The Strange Tale Of The Mine-Detecting Rat Who Won A Gold Medal
In September 2020, Magawa the HeroRAT (his actual job title) was awarded a gold medal for saving dozens of lives in Cambodia, as reported by Tanzanian-based charity APOPO. This rodent — an African giant pouched rat about the size of a chihuahua — detected more than 71 landmines and 38 other unexploded ordnances buried across the countryside over five years. With a super sense of smell, a weight light enough to avoid triggering active mines, and a potently trainable intelligence, Magawa was strapped to a harness and let loose to sniff out what would eventually be over 141,000 square meters of land, per the People's Dispensary for Sick Animals. And what did he get once he scratched an area of land to signal that he'd found a mine? A banana, as NPR explains.
PDSA — a U.K.-based veterinarian pet charity — has given out 30 awards to animals for life-saving work such as protecting families from armed intruders, rescuing children from fires, or aiding the police in the aftermath of terrorist attacks. With the exception of Magawa, all of them have been dogs. But APOPO, the organization that trains rats like Magawa, has schooled rats and dogs for over 20 years to detect not only mines but illnesses such as tuberculosis. Magawa, in particular, achieved superstar status, more than earning the tiny gold medal that straps to his harness.
The Khmer Rouge dictatorship left behind millions of landmines
Why does a rat need to detect landmines at all, you ask? To answer that, we've got to turn away from diminutive, adorable mammals and look to the hells of human military action.

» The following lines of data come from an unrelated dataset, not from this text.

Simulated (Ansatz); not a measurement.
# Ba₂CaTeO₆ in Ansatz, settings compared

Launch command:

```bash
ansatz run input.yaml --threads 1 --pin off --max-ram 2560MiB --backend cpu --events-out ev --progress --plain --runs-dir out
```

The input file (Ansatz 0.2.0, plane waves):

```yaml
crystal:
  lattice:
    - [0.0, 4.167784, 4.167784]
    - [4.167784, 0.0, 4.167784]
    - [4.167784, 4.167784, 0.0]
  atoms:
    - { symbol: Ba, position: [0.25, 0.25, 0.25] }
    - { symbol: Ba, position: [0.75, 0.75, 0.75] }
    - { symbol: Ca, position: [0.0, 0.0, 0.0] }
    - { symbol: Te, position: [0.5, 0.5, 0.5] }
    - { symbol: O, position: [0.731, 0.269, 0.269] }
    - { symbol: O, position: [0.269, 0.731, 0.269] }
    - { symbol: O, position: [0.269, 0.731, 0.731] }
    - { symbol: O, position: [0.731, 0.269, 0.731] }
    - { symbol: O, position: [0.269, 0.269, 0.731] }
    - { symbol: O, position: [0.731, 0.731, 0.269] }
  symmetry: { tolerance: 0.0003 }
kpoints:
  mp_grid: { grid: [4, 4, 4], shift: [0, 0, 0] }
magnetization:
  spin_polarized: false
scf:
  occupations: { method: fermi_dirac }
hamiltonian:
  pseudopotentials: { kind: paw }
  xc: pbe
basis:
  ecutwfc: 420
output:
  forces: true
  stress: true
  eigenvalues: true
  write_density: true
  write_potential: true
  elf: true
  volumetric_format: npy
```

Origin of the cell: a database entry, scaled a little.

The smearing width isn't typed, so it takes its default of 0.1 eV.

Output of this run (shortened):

Back in the 1960s, while the Viet Cong of Ho Chi Minh pushed southward in the neighboring country of Vietnam amid the war, political unrest also stirred in Cambodia, BBC reports. A jungle-based, militant wing of the Communist Party of Kampuchea, Khmer Rouge rose to power when another right-wing group deposed the nation's head of state, Prince Norodom Sihanouk, in 1970. A few years later, in 1975, Khmer Rouge took over the nation's capital Phnom Penh, as well as the country.
Pol Pot, leader of the Khmer Rouge, was inspired by China's ruling party and the possibility of a minimalist lifestyle "untainted" by Buddhism. In a vie to build an agrarian utopia, he arrested, tortured, and executed hundreds of thousands of people perceived as intellectuals, banished more to the countryside, abolished private property, and planted millions of landmines across the country.
An area of Cambodia's western border known as the K5 belt still tops the worldwide list of regions with the highest landmine densities. According to The Conversation, the 1,046-kilometer (650-mile) strip of land is festooned with nearly 2,400 mines per kilometer.
Pol Pot's reign lasted only four years until 1979, but he scarred the soul of Cambodia forever, as outlined in the Tuol Sleng Genocide Museum.
1997's UN Mine Ban Treaty started the healing process
As Voice of America reports, the United Nations Development Program claims that 4,320 people in Cambodia were killed or wounded by landmines and other unexploded ordnance in 1996 — violence from a conflict already dead for almost 20 years. In 1997, the United Nations passed its "Convention on the Prohibition of the Use, Stockpiling, Production and Transfer of Anti-Personnel Mines and on their Destruction," informally known as the "Ottawa Convention" or the "Anti-Personnel Mine Ban Treaty," per the United Nations Office for Disarmament Affairs. In 2019, after years of tireless mine-sniffing and disarmament, the number of individuals killed or wounded by landmines in Cambodia dropped to 77. And in a long-awaited turn for the better, the country is expected to be landmine-free by 2025.
Rats like Magawa played a hand in not only locating mines but rehabilitating Cambodia's psyche into something approaching peace of mind, per The Conversation. Christopher Cox, CEO and co-founder of APOPO, said on NPR, "We really trust our rats, because very often after clearing a minefield, our teams will play a game of soccer on the cleared field to assure the quality of our work." Elsewhere, Magawa's handler Malen said on the BBC, "He is small but he has helped save many lives allowing us to return much-needed safe land back to our people as quickly and cost-effectively as possible." Before retiring to a life of play and rest, Magawa will have a hand in training a new generation of rats.